12.31.2018

Outlook 2019: Eric Leve, Bailard

12.31.2018

Eric Leve is the chief investment officer at asset manager Bailard.

Eric Leve, Bailard

What was the most important lesson of 2018? 

Political risk isn’t limited to foreign markets.  Brexit, European disarray, and selected emerging market flare-ups did put pressure on non-US equities in 2018. Yet, the reality is that political risk probably rose most in the US, and the markets ignored it for at least 11 months.

The US began its first substantive trade war of the WTO era, undermined relations with a myriad of historical allies, and saw the executive branch try to intrude on the independence of the Federal Reserve.

If an emerging market had taken these actions, its equities and currency would have been crushed.  Actions such as this will accelerate the decline in America’s “exorbitant privilege” and likely point to a more challenging 2019 for US markets.

Will Wall Street return to focusing on innovation to drive alpha in 2019?

The rise of machine learning is undoubtedly one of the most obvious ways firms are looking to beat their peers.  Machine learning is, to my mind, the third step in the evolution of tools to understand financial markets following the Graham and Dodd era with a pencil and paper, the 1970s with programming languages, and SQL databases allowing institutional managers to analyze more data faster. Until now, we have relied on “linear relationships” to build models to understand market behavior. However, with machine learning, quantitative managers can model the markets more like our brain naturally does, in “nonlinear ways.” This will be a fertile area where a broad array of solutions will be executed, likely leading to less “factor crowding” that has been so common for quantitative managers for the past several years.
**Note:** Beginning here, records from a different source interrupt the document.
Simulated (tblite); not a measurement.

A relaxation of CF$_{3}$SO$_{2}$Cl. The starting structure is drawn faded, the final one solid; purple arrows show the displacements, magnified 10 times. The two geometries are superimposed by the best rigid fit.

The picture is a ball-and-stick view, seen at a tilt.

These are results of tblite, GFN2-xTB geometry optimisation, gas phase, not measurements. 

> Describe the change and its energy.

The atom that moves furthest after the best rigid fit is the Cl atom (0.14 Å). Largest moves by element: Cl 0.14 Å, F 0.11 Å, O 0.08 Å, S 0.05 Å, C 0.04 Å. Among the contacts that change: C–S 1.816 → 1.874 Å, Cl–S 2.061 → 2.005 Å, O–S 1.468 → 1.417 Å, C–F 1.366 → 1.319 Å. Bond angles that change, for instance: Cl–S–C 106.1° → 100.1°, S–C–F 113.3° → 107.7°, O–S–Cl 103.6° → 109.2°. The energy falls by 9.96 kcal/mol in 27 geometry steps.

Will 2019 be the ’Year of Institutional Crypto?” 

It will not. Cryptocurrencies have only succeeded in the ability to transfer money relatively anonymously.  By other traditional metrics, it has been an unmitigated failure.

The initial appeal of bitcoin was its finite supply, making it a more stable store of value as opposed to central banks which can print money indefinitely. But with more than 1,500 competitors in the ecosystem, the supply of cryptos has become extremely open-ended. Crypto also has failed to take off as a means of exchange, with little infrastructure or willingness for cryptocurrencies to support traditional commerce. Finally, with governments including the US deeming them assets, crypto sales are now taxed based on their gains or losses. This severely limits their utility, especially for those hoping to create exchange-traded mechanisms for cryptocurrencies.